Day 107: Towyn to Pontllyfni

Distance: 22.77 miles

Ascent: 4264 feet

Weather: Very Windy Morning, Sunny & lighter Winds Afternoon

Accommodation: Cae Clyd Campsite 


Well the weather had been pretty atrocious overnight with the wind increasing up to strength and the rain lashing down. I was dry and warm in my sleeping bag and on my roll mat. But knowing how saturated the ground was that I was pitched on I knew there would be a fair amount of moisture/water that would have made its way through my ground sheet under my roll mat.

Fortunately, the rain had stopped by the time I was packing up though the wind was still very strong. As expected the base of the tent was wet (very wet), as was the outside due to the rain, so I just packed the whole soggy mess into its bag hoping I would have an opportunity to dry it this evening.

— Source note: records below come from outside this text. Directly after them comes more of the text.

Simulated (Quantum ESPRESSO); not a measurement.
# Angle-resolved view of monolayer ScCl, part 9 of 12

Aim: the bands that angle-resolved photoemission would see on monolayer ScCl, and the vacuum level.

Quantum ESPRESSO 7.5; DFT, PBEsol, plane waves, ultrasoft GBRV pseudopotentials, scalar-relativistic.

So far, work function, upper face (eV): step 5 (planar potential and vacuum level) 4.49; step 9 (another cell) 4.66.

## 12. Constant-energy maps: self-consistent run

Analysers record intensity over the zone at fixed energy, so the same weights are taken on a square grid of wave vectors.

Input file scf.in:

The fist part of the walk like the end of yesterday, followed a route that hardly warranted the name path. Seemingly following boggy sheep trails, and at times where there was a route the mud was higher than my boots. There were signs that they are doing something about this stretch as there were a couple of new bridges/boarded sections, some of these were really useful, some were just bizarre as they appeared to be placed not on the actual route, unless at a later date they are going to make a path that diverts towards them. Due to this the first 5 miles were very slow but I eventually made it to Porth Dinllaen. This is a lovely sheltered collection of cottages and a pub (Ty Coch Inn), set in a beautiful location. The pub was unsurprisingly not open at 10am, but makes some bold claims ’Arguably best pub in Wales, and voted in top 10 beach bars in the world’, it is a nice location but I cannot verify those statements.

It did not take long till I reached Nefyn, where a short diversion inland took me to a good Spar where I was able to stock up on a good selection of things, and due to the wind and in fact quite cold conditions I decided I would take 15 minutes and have a tea in café. Surprisingly a farily large place like Nefyn now appears to have no café (all shut down) but just as the coast path was leaving Nefyn it passed the small Maritime Museum which had a lovely volunteer led café so I did have my little break.

I was wondering where all this sun and warm weather that was forecast was as I left on the footpath out of Nefyn. This next stretch had a very good path, firstly heading inland of the road skirting an old slate mine, before recrossing the road and heading back to the coast. At this moment the sun suddenly came out and the temperature literally increased instantly. This next stretch had been one I had looked forward to since planning due to its interesting topography and old slate mines.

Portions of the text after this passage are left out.